Originally posted by ZombieJesus
Not very impressive, just a combination of proven technologies, but nothing groundbreaking. For all the people saying "getting closer" no, its not.
It's based on the same gravity fighting technologies as an airplane and helicopter. When japan makes a sphere that has no rotary propeller and wings,
thats when we will be "closer".
You are correct, I'm an R/C nut and this is basically the same as this R/C craft:
Or this one:
These are VTOL (vertical take off and landing) craft that can also fly horizontally. The Japanese version just has a round cage built around it. Yes
the Japanese version has stabilization features too, but the same 3 axis gyros are finding their way into hobby-grade R/C craft as well.

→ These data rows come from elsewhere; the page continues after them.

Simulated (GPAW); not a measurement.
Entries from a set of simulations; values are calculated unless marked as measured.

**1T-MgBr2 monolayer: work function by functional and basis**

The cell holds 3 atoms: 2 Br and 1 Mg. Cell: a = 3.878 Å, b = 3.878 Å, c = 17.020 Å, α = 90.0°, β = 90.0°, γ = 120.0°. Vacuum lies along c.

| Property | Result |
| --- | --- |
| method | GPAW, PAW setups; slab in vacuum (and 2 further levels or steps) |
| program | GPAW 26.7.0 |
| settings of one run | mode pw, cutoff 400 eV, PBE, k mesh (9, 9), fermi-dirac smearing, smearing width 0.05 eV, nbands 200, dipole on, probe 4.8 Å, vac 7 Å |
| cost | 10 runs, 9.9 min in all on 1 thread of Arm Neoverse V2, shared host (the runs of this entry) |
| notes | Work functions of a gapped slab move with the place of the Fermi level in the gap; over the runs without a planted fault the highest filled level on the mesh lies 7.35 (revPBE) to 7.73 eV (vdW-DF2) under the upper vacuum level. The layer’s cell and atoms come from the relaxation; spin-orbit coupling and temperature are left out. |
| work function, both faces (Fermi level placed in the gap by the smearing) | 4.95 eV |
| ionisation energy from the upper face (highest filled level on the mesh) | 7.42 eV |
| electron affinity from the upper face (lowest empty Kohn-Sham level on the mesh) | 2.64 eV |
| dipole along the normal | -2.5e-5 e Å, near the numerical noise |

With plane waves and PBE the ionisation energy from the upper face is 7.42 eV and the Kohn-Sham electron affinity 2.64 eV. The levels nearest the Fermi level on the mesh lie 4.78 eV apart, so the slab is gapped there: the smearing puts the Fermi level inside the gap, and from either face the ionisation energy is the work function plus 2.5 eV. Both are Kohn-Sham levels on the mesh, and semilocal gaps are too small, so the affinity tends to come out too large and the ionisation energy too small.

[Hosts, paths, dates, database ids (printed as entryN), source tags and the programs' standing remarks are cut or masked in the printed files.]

EDIT TO ADD: Watch this You Tube video for information from Horizon Hobby about new 3 axis gyro technology that they're adding to all their micro R/C
I have a tiny collective pitch heli of theirs that uses this technology and it is astonishing at how stable it is even in high winds. It barely weighs
an ounce but can fly in over 20 mph wind. They're going to start putting it on micro planes too. I don't think most people realize how far hobby-grade
R/C has progressed in the last 5 years, we already have micro planes and helis that are scarcely an ounce that can carry on-board video cameras and
fly in high wind. I can't imagine what the military has.